HOW TO DEVELOP A SLOW LOOKING PRACTICE

Slow looking is not only an important part of my work, it is also a personal practice – something that I’ve been doing regularly for the last few years. I’m really interested in developing my observational skills and I’m also fascinated by what happens when we spend a longer period of time looking at something.

Our general approach to looking is, however, flawed and we try to look at things as briskly and efficiently as possible.

We need to slow our looking down and give our brain the time and space to focus on what is in front of us.

Developing a daily slow looking practice will enable you to improve your observational skills and start noticing more details.

And if we are better at this ourselves, as educators, then we are in a far better position to guide others through the process of slow looking too.
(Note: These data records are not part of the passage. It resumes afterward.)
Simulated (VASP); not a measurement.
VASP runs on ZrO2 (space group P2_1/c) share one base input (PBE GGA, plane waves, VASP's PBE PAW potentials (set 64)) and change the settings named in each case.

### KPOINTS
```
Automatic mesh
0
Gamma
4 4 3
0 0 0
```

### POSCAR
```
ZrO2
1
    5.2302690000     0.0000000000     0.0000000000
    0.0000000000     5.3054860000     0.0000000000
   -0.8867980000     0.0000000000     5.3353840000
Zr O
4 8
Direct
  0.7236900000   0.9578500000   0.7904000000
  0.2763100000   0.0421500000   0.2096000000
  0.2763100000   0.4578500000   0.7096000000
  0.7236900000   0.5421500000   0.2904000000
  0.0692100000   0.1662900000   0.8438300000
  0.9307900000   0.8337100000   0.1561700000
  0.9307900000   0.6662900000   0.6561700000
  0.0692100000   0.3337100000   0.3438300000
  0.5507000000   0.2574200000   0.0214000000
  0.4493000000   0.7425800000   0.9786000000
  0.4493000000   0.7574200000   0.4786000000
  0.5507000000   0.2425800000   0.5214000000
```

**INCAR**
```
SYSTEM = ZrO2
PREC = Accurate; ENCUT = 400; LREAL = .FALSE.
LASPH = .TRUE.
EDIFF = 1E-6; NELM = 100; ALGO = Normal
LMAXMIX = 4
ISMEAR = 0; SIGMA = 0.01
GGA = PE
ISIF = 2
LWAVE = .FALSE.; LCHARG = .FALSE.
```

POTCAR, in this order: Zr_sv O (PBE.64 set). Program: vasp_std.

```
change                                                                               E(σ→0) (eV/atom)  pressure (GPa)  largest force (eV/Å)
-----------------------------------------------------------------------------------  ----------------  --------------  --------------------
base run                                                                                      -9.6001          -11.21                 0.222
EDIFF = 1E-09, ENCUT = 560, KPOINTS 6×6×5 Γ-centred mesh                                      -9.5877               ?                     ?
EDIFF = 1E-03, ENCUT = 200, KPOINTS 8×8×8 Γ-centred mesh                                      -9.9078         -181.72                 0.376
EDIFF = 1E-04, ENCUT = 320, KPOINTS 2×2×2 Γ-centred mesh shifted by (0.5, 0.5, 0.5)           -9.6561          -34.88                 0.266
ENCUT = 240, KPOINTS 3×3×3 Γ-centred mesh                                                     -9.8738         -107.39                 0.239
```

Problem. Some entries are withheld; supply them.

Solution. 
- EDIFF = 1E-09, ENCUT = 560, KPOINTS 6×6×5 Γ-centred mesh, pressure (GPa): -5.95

So, here are 6 ways you can start to develop your own daily slow looking practice – I’ve included a number of ideas, some outside, some inside, some to do with art, some not. The idea is that you pick one of these activities and you do it every day for a few days and see what happens. After a few days you should start to notice a difference!

Everything I do in my work is underpinned by slow looking. It has been a huge part of my work over the last 10 years. I’ve led slow looking sessions with all types of age groups – from the very young, to teens, adults, and beyond. I even developed a 6 part online course on the subject last year. 
But it’s also a personal practice – something that I’ve been doing regularly for the last few years. I’m really interested in developing my observational skills AND I’m also fascinated by what happens when we spend a longer period of time looking at something.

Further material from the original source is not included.